I am aware that questions on this topic are around on this site, but they all seem to require information about the group that is not available to me in this problem.
Consider the special linear group $G = SL(2,\mathbb{F_{3}})$, i.e. the group of $2 \times 2$ matrices of determinant $1$ over the field of order $3$, $\mathbb{F_{3}}$.
I want to find the number of Sylow 3-subgroups of $G$. I have so far shown that $|G|=24$ and that the centraliser of $G$, $Z(G) \neq \{1_{G}\}$. By Sylow's theorem I know that $n_{3} \in \{1,4\}$ as well as $n_{2} \in \{1,3\}$. Now if I knew how many Sylow 2-subgroups of $G$ there are, I think this problem becomes fairly easy. But I don't have this information and am stuck.
Any help would be appreciated!
There is a property who says that the number of elementes by order 3 is $n_3(3-1)$.

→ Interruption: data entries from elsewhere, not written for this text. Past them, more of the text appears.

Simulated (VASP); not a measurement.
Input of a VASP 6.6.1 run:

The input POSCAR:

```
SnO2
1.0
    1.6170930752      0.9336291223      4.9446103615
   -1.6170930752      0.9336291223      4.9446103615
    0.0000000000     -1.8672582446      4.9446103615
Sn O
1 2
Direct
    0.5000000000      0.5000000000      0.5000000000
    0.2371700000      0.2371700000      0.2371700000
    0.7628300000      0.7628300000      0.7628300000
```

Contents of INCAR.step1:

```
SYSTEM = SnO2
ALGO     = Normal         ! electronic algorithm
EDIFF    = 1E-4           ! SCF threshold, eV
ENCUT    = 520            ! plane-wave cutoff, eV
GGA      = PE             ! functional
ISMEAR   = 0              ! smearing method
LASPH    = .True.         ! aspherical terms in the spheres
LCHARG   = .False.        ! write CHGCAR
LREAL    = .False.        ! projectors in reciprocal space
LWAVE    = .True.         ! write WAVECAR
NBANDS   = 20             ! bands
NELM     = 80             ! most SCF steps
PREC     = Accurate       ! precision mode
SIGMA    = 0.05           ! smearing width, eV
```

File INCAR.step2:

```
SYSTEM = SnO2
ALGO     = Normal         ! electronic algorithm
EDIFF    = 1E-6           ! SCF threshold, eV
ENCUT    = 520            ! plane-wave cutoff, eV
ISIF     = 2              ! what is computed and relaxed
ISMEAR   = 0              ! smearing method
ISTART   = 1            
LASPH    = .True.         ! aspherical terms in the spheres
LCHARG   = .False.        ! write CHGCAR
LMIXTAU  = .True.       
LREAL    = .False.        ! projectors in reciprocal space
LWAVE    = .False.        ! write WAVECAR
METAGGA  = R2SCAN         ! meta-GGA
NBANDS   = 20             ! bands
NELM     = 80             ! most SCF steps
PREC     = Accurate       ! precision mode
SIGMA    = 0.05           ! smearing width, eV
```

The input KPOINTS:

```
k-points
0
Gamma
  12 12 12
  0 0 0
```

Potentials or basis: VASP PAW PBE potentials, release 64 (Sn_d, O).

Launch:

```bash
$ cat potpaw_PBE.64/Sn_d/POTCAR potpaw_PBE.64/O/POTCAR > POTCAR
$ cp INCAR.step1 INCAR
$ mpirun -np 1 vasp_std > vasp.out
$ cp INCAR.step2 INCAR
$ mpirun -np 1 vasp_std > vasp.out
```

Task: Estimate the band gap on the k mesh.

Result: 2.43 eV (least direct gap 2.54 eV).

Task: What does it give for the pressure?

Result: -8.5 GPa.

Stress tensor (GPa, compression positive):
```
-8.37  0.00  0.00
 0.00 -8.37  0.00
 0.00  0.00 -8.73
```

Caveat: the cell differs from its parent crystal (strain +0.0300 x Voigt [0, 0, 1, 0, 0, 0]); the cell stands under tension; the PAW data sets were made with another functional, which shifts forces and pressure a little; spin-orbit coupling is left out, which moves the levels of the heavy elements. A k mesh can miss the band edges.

If $n_3$=1 then you have just 2 elements by order 3. Let consider the next matrices :
$\begin{pmatrix} \hat{1} & \hat{1} \\ \hat{0} & \hat{1} \end{pmatrix} \quad, \begin{pmatrix} \hat{1} & \hat{0} \\ \hat{1} & \hat{1} \end{pmatrix} \quad, \begin{pmatrix} \hat{2} & \hat{2} \\ \hat{1} & \hat{0} \end{pmatrix} \quad $
They are in G and have order 3. So, $n_3$=4.